Written by Silusapho Nyanda

School pupils from schools across the country will now get the chance to step into the shoes of the South African Reserve Bank’s (SARB) Monetary Policy Committee (MPC).

The pupils participated in the MPC Challenge, which is a school project being run by the Reserve Bank in Gauteng, Limpopo, Free State, Mpumalanga, Eastern Cape, Northern Cape and the North West.

It offers the opportunity for Grade 12 economics learners and their teachers to become “members” of the Monetary Policy Committee for a few weeks. SARB runs the competition in partnership with the Department of Basic Education.

At the actual MPC meetings, members analyse a considerable amount of economic information and then decide whether the repurchase, or repo rate, should go up, down or stay constant.

Schools participating in the challenge are given the chance to step into the shoes of the Monetary Policy Committee and, using the SARB's data, analyse and decide on what should happen to the repo rate.

During the competition, pupils from Hoerskool Linden in Johannesburg impressed the judges with their ability to analyse and understand the country’s economy.

Elsjevon Briel, Timothy Schwartz, Paula Prinsloo and Tamé-Lee Beck were awarded second prize in the competition.

“The assessment made by us at the time and contained in the statement was that over the medium term the increasing petrol prices and electricity tariffs posed an upside risk to inflation. With that being said the sluggish demand in the economy would offset the above-mentioned cost pressures,” said Schwartz.

Beck added that the competition showed them the impact inflation has on the economy.

She said that she also learned about “how purchasing power greatly affects growth or the decline thereof, along with other idiosyncratic factors to South Africa that also affect the economy in some significant manner.”

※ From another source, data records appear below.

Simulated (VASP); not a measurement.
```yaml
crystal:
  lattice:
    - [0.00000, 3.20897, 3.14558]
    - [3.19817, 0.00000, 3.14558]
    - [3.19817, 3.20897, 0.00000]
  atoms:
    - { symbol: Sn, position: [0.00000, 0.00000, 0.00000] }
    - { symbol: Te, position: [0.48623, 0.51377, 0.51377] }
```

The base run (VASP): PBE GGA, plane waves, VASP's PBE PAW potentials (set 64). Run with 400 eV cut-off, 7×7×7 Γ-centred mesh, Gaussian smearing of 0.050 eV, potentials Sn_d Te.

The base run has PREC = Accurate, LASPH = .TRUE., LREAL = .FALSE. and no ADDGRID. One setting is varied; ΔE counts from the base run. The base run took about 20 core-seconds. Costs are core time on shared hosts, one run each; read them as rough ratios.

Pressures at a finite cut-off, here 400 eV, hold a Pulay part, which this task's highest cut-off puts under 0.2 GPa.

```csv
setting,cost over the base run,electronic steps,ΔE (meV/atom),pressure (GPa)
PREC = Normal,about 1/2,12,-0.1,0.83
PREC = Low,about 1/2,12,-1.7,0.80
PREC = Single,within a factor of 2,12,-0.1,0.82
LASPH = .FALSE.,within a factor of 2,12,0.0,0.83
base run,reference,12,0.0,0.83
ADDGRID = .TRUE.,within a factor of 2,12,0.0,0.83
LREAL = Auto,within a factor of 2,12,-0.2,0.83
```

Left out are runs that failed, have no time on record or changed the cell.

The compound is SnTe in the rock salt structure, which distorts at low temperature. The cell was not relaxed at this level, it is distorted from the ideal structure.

According to Prinsloo, the challenge helped educate her about economic realities.

“This competition has opened so many doors for me and has allowed me to not only understand the world of economics, but also consider economics as a field of study,” she said.

The pupils, who all are studying economics, said the prize money they had received from the competition would be put in to a savings account. Each of the second-placed pupils received R9 000 and the school received R16 000.

Basic Education Minister Angie Motshekga said the competition gives pupils the opportunity to practice a situation that they might encounter in their careers or personal lives, and enable learners to experience a different perspective and think creatively.

“The MPC Challenge inspires young people to understand the role of economics in the day-to-day lives of the people. We hope all of you are inspired enough to take up a career in economics.

“Critical role-play requires students to embody voices and perspectives that may be quite different from their own,” said Minister Motshekga.

SARB Governor Lesetja Kganyago said the information students received from the competition would help them build a brighter future. 

“What your parents might leave you in physical wealth you just might lose. Somebody might steal it, or it was invested in some financial asset whose price might crash, but the education you get stays in your head and no one can take it away from you,” he told students.